XIV., p. 78.
PERSIA.
Speaking of Saba and of Cala Ataperistan, Prof. E. H. Parker (Asiatic Quart. Rev., Jan., 1904, p. 134) has the following remarks: “It is not impossible that certain unexplained statements in the Chinese records may shed light upon this obscure subject. In describing the Arab Conquest of Persia, the Old and New T’ang Histories mention the city of Hia-lah as being amongst those captured; another name for it was Sam (according to the Chinese initial and final system of spelling words). A later Chinese poet has left the following curious line on record: ‘All the priests venerate Hia-lah.’ The allusion is vague and undated, but it is difficult to imagine to what else it can refer. The term sêng, or ‘bonze,’ here translated ‘priests,’ was frequently applied to Nestorian and Persian priests, as in this case.”
XIV., p. 80. “Three Kings.”
Regarding the legend of the stone cast into a well, cf. F. W. K. Müller, Uigurica, pp. 5–10 (Pelliot).
XVII., p. 90. “There are also plenty of veins of steel and Ondanique.”

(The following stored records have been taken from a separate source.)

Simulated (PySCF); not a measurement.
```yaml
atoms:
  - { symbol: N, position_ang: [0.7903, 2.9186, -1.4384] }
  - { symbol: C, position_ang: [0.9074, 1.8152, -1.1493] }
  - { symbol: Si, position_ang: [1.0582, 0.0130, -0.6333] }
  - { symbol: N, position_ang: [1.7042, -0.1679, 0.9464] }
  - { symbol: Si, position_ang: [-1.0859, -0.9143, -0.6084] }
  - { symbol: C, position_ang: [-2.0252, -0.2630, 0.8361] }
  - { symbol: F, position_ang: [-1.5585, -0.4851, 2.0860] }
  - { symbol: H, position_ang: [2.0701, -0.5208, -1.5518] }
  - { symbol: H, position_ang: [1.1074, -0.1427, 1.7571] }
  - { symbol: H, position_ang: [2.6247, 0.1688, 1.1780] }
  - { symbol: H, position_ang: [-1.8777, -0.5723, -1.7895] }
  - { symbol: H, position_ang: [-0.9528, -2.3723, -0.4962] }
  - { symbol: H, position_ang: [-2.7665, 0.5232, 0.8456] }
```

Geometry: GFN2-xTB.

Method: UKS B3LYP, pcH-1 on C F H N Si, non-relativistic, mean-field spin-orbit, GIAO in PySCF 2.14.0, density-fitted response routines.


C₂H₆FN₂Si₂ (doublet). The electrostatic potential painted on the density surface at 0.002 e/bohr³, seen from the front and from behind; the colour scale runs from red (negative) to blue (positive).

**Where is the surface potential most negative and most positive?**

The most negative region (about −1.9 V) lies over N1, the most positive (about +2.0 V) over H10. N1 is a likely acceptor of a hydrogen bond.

“The ondanique which Marco Polo mentions in his 42nd chapter is almost certainly the pin t’ieh or ‘pin iron’ of the Chinese, who frequently mention it as coming from Arabia, Persia, Cophene, Hami, Ouigour-land and other High Asia States.” (E. H. Parker, Journ. North China Br. Roy. Asiatic Soc., XXXVIII., 1907, p. 225.)
XVIII., pp. 97, 100. “The province that we now enter is called Reobarles.... The beasts also are peculiar.... Then there are sheep here as big as asses; and their tails are so large and fat, that one tail shall weight some 30 lbs. They are fine fat beasts, and afford capital mutton.”
Prof. E. H. Parker writes in the Journ. of the North China Branch of the Royal Asiatic Soc., XXXVII., 1906, p. 196: “Touching the fat-tailed sheep of Persia, the Shan-haï-king says the Yuëh-chï or Indo-Scythy had a ‘big-tailed sheep,’ the correct name for which is hien-yang. The Sung History mentions sheep at Hami with tails so heavy that they could not walk. In the year 1010 some were sent as tribute to China by the King of Kuché.”
“Among the native products [at Mu lan p’i, Murābit, Southern Coast of Spain] are foreign sheep, which are several feet high and have tails as big as a fan. In the spring-time they slit open their bellies and take out some tens of catties of fat, after which they sew them up again, and the sheep live on; if the fat were not removed, (the animal) would swell up and die.” (Chau Ju-kwa, pp. 142–3.)